❉ We asked rock journalist Hermione Moonraker to write a few words about her love for Brian Pern (1951-2017).
A storm was blowing in Hemel Hempstead. I awoke, shocked, from a fevered dream. Ironically, I had enjoyed a succulent Chinese meal the previous night, but it hadn’t sat well. Swallowing hard, I grabbed my smartphone and, shaking, scrolled through my BBC News app notifications until I found it. Pern is dead. “STOP ALL THE CLOCKS!” I yelled in despair. My dogs howled in sympathy.
Those of us who grew up in quiet middle-class families after WW2 did so without a musical hero. Lennon and Bowie had the raw talent, but until Pern, talent hadn’t met an unassuming, yet precocious, frame of reference. Thotch’s public school background was the source of scorn for many ignorant rock critics, but true Thotch fans realised that the band’s isolation from the common man was what gave their music the other-worldly quality that we all needed in those turbulent counter-culture times.

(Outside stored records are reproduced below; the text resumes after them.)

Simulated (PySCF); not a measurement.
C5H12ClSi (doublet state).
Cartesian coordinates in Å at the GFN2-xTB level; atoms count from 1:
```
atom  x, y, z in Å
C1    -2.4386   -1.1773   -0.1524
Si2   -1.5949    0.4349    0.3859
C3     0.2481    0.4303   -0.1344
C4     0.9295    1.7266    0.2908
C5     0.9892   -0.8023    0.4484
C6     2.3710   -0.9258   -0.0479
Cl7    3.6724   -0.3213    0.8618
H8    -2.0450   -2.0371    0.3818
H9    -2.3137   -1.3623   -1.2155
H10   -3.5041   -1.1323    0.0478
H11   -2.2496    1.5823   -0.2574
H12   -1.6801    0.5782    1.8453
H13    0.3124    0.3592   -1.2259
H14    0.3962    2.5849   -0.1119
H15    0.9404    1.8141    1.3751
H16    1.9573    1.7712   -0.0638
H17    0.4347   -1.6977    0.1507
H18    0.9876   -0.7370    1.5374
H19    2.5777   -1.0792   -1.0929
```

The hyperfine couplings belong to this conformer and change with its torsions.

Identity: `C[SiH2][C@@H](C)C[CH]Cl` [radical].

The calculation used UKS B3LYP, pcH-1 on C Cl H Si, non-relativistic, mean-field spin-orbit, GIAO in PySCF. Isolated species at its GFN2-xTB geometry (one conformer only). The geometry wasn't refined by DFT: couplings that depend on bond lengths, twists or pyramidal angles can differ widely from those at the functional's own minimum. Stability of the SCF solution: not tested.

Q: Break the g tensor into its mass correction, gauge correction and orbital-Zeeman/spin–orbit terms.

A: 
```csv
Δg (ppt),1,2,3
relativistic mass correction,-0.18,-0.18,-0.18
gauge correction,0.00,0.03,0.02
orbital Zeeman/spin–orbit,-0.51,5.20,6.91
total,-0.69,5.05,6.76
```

Of course, although Thotch was a perfect cocoon for the younger Pern, it was inevitable that such a musical butterfly would need the wider stage of a solo career to spread his wings. Pern’s lack of cultural baggage would lead him to seek out alternative ways of expressing himself through music, the most prominent success being ‘Spirit Level’ with the pioneering Plasticine. The band name, of course, referring to Pern being the first musician to use plasticine in music, with an unforgettable music video. Only Brian could think of using Thotch’s success to finance him bringing artists together from the troubled streets of Soweto to the Peruvian foothills and causing him to invent World Music with the sublime ‘Shelf Life’ album. This album was ground-breaking in so many ways, including being the first to be issued on CD with a computer game included, which led to Pern demonstrating said game on the BBC’s Tomorrow’s World.
Pern was always an artist of contradictions. Although his musical drive led him to EPs such as ‘Worm Exquinox’, he also wasn’t afraid to dip his toe in more commercial fare such as ‘Winter in Winnipeg’, and his solo Christmas hit ‘I Wish I Was With My Missus’, which really conveyed the tragic and touching aspects of Christmas in the trenches of WW1. Pern had many successful collaborations with female artists, such as Alison Swan with ‘Keep Trying’, a tribute to the struggles of Clive Sinclair, and Maria Domingos with the Winter Olympics theme ‘Winter in Winnipeg’. A brief appearance in Doctor Who confirmed that his talents covered an awful lot of creative bases. His fearlessness led to him embracing the Madchester craze with his band Stoned The Crows and their Get Real Quick album, with ‘Maraca Man’ introducing Brian to a whole new generation.
Pern’s openness to foreign cultures, did, sadly, lead him to be misunderstood. Pepita Sanchez has been Brian’s muse and inspiration, but the age difference between them did cause a lot of nasty gossip. I guess pioneers have always been vulnerable to small-minded criticism. I’m pleased to see that the partnership with Pepita has been long-lasting and fruitful, even surviving his second marriage, as I’ve always felt the side-effect of Pern’s genius is a loneliness, palpable in his music and in his touching stare into the middle-distance.
Perhaps the best gig of my life was seeing the great, long-awaited rock opera Day of the Triffids at Wembley. I feel this was the most successful expression of Pern’s environmentalism, with Pepita making love to a Triffid signifying the ironic rape of humans by plant life. Brian also demonstrated his generosity, giving up some of the opera to Paul Young and Mark King. His generosity even extended to him letting Sting and Mike Batt lead the opera on Mount Kilimanjaro, as his relentless hard work was taking such a great toll on his health. Whilst recording a charity single for depressed polar bears, Brian suffered a major heart attack due to his lust for perfection and made the sad decision to resign from the music industry; ironically heartbreaking for his fans, who helped Brian deal with the financial difficulties arising from a career in search of the sublime.
However, this wasn’t yet Brian’s time. After a brief parting of ways with his iconic agent John Farrow, they reunited for the 30th anniversary of ‘Shelf Life’ and the induction of Pern into the Rock and Roll Hall of Fame, which prompted another reunion; that of Thotch. The public’s appetite was whetted by the musical Stowe Boys, with more joy for the fans due to the rash of Thotch autobiographies that accompanied the reunion. I am unable to express how grateful I was to see Brian in his last concert, especially as he was celebrating the joy of being a father again.
Stumbling downstairs in my grief, I flopped down in my living room, wondering how I should get through the day. I was running my fingers around my vinyl of ‘Onion Divorce’ when my cuckoo clock marked the bastard passing of the hour since I’d heard about Brian’s death. I screamed.